The role of technology in helping China’s small businesses realize their potential

Editor’s note: This was contributed by Hao Huang, President of MYbank. MYbank was established in June 2015 and was among the first batch of pilot private commercial banks in China and is part of Ant Financial Services Group. It was also the first bank in China that was set up entirely on the cloud, without physical branches. Before joining MYbank, Hao Huang held positions at China Construction Bank, Sino-German Bausparkasse, CCB Principal Asset Management.

Imagine for a moment the plight of a small business owner in China. Let’s use as an example the owner of a spicy hotpot restaurant who employs a number of cooking and serving staff. Business is good, and he wants to expand and open a couple more outlets. In the US or Europe, he might go to a bank for a small business loan. But in China, he knows that a loan is not easy coming, so he has to rely on profits to grow. New restaurants will eventually open, but at a much slower rate than if they could borrow money.

The case of a solitary entrepreneur is not common when thinking about China’s extraordinary growth story since it is the country’s corporate titans that attract the most attention. The big companies power ahead with overseas acquisitions, complete record-breaking IPOs, and introduce innovative technologies. But it is important not to overlook the 73 million small and micro-sized businesses that make an important contribution to national economic development.

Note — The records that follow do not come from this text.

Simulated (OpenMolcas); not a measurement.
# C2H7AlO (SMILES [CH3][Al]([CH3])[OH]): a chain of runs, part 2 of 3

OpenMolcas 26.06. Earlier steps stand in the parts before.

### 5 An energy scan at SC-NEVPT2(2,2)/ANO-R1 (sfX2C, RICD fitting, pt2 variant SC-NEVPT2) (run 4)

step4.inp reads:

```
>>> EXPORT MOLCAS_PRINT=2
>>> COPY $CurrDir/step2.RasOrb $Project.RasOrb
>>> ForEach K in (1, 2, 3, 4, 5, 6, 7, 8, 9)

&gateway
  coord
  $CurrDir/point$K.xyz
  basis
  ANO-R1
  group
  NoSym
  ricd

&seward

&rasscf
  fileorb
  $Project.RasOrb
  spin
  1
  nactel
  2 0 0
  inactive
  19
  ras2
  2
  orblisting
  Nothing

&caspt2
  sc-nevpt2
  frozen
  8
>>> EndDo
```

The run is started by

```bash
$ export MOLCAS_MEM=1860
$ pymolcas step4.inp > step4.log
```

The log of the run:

There is enormous diversity among these small businesses. Many are run by individuals – such as a farmer selling their produce or a parent operating an online store in their spare time. Others are slightly larger, such as a local mechanic that employs some assistants. Despite the wide range of companies in this category, there is one longstanding issue that affects them all – namely, difficult access to credit.

The inability to get a small business loan does not just stifle expansion. It can also impact chances of survival, due to cash flow issues. A small business, for example, might need a short-term loan to carry on operating when it is waiting on several overdue payments.

Data from a World Bank report on financial inclusion helps put this problem into perspective. Only 14% of China’s small businesses have access to loans or line of credits, compared to 27% of smaller firms in G20 countries. The same report cites a survey highlighting a number of reasons that small-scale entrepreneur might not apply for a line of credit. These include complex application processes, the insufficient size of the loan, and a belief that it would not be approved anyway.

This situation might sound somewhat strange since China has the biggest banks in the world. But large banks with their traditional brick and mortar business models, favor a paper-based application process which is not designed to handle many thousands of small business loans. Large banks also tend to have little information about the creditworthiness of small businesses, while they are also cautious about lending to borrowers with no collateral.

The solution lies in a new banking business model that takes advantage of the latest technology. At MYbank we have integrated cloud computing, artificial intelligence, and real-time risk management to create a solution that allows us to quickly meet the demands of millions of small business owners. With just 400 employees, more than half of whom are AI experts and risk management scientist, we have already extended credit to more than seven million firms, with a total value exceeding RMB 700 billion yuan ($110 billion) as of March 2018.

The trick is to use artificial intelligence to automate the application process. It takes only less than 3 minutes to apply for a loan on one’s mobile phone, while approval takes less than 1 second without any human intervention. Our risk assessment AI ensures that money goes to creditworthy businesses, and our non-performing loan ratio is around one percent – a level significantly lower than when the big banks make small business loans.

Our business model fits into a broader shift in China towards an inclusive digital financial ecosystem. The most dramatic development in recent years is that incredible growth in the use of mobile payment platforms, an area where China is clearly the world leader. Consumers no longer need to carry coins and notes around with them, while businesses can avoid the transaction costs associated with cash and cards.

The next step is to support technological innovation in inclusive finance so more small businesses and farmers can access the funding they need to survive or scale up. This is another area where China is also in the lead, where regulators are playing a highly supportive role. This year, we have already seen a significant acceleration of technology adoption among major Chinese banks, which have set their up their own inclusive finance departments and while at the same time partnering with FinTech companies to reach small businesses and farmers that were traditionally too costly to serve.

This is a business model that is not limited to China, as the International Finance Corporation and other global development banks have expressed interest in how smart lending can be applied in other countries, especially with regards to supporting farmers.

The economic impact of providing widespread access to credit for China’s small companies will be significant, as it will allow more people to set up on their own and try out new business ideas in the real economy. In effect, it is a way to empower the entrepreneurial spirit. Some of China’s largest companies started out as tiny companies with a will to succeed. The small businesses we lend to today could be on their first steps to greatness. All they need is access to the credit that has for so long been out of their reach.